A new report from Connecticut Voices for Children attempts to drill down on how Connecticut’s labor market has weathered the Great Recession.
The report found that low-wage jobs increased, high-wage jobs decreased, and unemployment among minorities remained high even though the Great Recession ended seven years ago.
The report concludes that those changes in the state economy pose challenges for low-wage workers and the state’s economy.
“Higher unemployment and lower wages for workers of color exacerbate existing disparities in opportunity, with significant implications for both the competitiveness and fairness of our state’s economy,” Ellen Shemitz, executive director of Connecticut Voices for Children, said.

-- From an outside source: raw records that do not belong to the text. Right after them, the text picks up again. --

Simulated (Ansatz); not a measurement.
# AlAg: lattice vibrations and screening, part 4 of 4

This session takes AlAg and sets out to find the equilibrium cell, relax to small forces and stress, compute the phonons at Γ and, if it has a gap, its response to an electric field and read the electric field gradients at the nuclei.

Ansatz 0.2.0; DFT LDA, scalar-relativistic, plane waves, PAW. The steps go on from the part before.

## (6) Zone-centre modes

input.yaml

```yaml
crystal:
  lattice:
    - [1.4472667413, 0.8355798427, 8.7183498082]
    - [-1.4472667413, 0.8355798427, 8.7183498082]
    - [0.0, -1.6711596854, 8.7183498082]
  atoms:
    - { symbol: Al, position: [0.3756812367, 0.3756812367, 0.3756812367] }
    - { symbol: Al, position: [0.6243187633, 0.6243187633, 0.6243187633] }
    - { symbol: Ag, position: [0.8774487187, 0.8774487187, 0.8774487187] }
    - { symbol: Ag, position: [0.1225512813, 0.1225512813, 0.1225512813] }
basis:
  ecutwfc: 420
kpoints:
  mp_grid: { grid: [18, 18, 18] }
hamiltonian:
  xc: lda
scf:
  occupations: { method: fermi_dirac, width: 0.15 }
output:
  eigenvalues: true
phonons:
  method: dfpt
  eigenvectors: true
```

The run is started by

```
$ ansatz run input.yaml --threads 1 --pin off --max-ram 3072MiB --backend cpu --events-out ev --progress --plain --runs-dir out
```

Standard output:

The report found that since 2001, the share of private-sector jobs in low-wage industries has increased by 20 percent, while the share of private-sector jobs in high-wage industries has decreased by 13 percent. In addition, 44 percent of private sector growth since 2010 has been in low-wage industries.
The public sector, which is composed almost entirely of mid- and high-wage industries and disproportionately employs people of color, has shed more than 14,000 jobs since 2008, according to the report.
At the same time, unemployment has returned to pre-recession levels for white and college educated workers, but unemployment for workers of color and those without a college education have yet to recover.
Because workers of color are overrepresented in the low-wage industries that have driven the state’s job recovery, racial and ethnic wage gaps have widened, the report found. According to the latest data, minorities’ median hourly wages stand between $7.25 and $8 lower than whites.
“The growth in low-wage industries is a double-whammy for working families — not only do they pay less, but they also lack the benefits, predictability and flexibility of jobs past,” Ray Noonan, associate fiscal policy fellow at Connecticut Voices for Children and report co-author, said.
The report also found that during the Great Recession, Connecticut’s mid- and high-wage industries bore nearly all of the job losses, and that during the current recovery, low- and mid-wage industries are growing the fastest. However, it also noted that Connecticut’s high-wage industries began shedding jobs well before 2008, so the intensity at which the state shed high-wage jobs increased during the Great Recession. The trend of low-wage jobs replacing high-wage jobs is being called the “jobs swap,” by the organization.
“Connecticut’s jobs swap has implications for individual family economic well-being and for the state’s overall revenue sufficiency,” Derek Thomas, a fiscal policy fellow at Connecticut Voices for Children and report co-author, said. “The first decade in the 21st-century — which includes the loss of manufacturing jobs in the early 2000s as well as the vast job losses during the Great Recession — has left the state with a sizeable high-wage jobs deficit.”
Over the last 15 years, which includes the years leading up to the recession, the share of jobs in low-wage industries in Connecticut increased by 20 percent while the share of work in high-wage industries declined by 13 percent
According to the report, although 97.7 percent of Connecticut’s net job losses during the recession were in mid- or high-wage industries, only 56 percent of net job growth since then has been in similarly well-paying sectors — 49 percent in mid-wage industries and just 7 percent in high-paying industries.
The report also found that the median and bottom 10 percent of wage-earners have seen their wages decline by more than 2 percent since 2002, while the top 10 percent have experienced growth of more than 11 percent.
Connecticut Voices for Children is recommending that lawmakers look at a number of steps to bridge the gap and provide relief to working families. It recommends restoring Connecticut’s Earned Income Tax Credit to 30 percent of eligible recipients receive from the federal program. The Connecticut EITC is currently providing 27.5 percent of the federal credit.
The group also calls for increasing the state’s minimum wage to $15 an hour. The minimum wage will be $10.10 starting in January.
The report found that 16 of the 92 private industries it analyzed pay an average wage of less than $15 per hour. Raising the minimum wage to $15 per hour would offer relief to 336,000 workers, the report found.
It also recommended restoring funding for child care subsidies. Earlier this year, because of changes in the program, 12,900 families were no longer eligible for subsidies.
Lower down on the list of recommendations are changes to how local schools are funded and investment in infrastructure, such as airports, bridges, railways, roads, and broadband.
A court decision expected to be released Wednesday will likely determine how the state funds local schools.